The Church can recognize or NOT recognize marriage however it chooses - religious marriage being wholly different by necessity from state marriage. The Roman Catholic Church has a long history of deciding which marriages it recognizes and which it does not. This can apply to homosexual marriage as well - if your faith believes it to be evil, then your faith does not have to recognize its legitimacy.
You do NOT, however, have any right whatsoever to legislate your beliefs. You opposition is based on religious concerns, and you are by all means entitled to them. But your religious concerns are IRRELEVANT to people who do not share your beliefs. You have no more right to disallow gay marriage than a homosexual majority would have the right to abolish heterosexual marriage.
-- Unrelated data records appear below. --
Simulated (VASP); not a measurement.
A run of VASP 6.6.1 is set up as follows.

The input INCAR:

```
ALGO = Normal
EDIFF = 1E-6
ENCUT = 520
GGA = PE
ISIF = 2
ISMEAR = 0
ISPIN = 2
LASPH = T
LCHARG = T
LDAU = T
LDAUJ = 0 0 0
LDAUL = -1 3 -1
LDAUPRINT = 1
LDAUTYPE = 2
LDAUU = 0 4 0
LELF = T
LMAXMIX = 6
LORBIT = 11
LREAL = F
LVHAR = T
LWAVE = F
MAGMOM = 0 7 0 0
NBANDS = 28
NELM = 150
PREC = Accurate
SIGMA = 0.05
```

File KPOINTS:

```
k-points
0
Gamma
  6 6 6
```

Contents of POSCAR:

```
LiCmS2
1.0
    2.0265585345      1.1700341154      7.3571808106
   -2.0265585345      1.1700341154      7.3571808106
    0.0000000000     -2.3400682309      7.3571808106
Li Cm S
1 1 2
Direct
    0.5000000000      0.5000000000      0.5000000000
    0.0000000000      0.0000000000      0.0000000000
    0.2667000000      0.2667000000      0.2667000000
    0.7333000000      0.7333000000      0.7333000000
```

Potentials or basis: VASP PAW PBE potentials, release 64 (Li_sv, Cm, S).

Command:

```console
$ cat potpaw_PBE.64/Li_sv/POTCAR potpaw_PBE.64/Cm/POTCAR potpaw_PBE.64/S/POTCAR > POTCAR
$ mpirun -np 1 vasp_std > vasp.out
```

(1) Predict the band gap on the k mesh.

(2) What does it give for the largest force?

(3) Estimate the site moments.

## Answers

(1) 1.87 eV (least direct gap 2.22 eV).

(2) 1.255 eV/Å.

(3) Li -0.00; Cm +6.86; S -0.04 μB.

Arguments against gay marriage are all religious in nature, thinly veiled by unfounded assertions that gay marriage will somehow lessen heterosexual marriage. The only "evidence" supplied is either "The Bible says it's wrong!" or, as you yourself said, "it violates the principle of marriage, and we may not see its effects right away, but if we allow this it will be bad! You'll see!" You, of course, have no evidence to back up this claim.
As far as your suggestion that marriage is:
...first and formost about heterosexual union, and the PRINCIPLE of natural reproduction, which gays are in PRINCIPLE incapable of.
Ha! What about infertile couples? If marriage is all about reproduction, and gays shouldn't be allowed to marry because they are incapable of reproducing, does that mean infertile marriage should be abolished as well? What about people who marry for reasons wholly different from having children? If I and my girlfriend don't want to have children, should we not be allowed to be married despite our feelings for each other? Your argument is ludicrous.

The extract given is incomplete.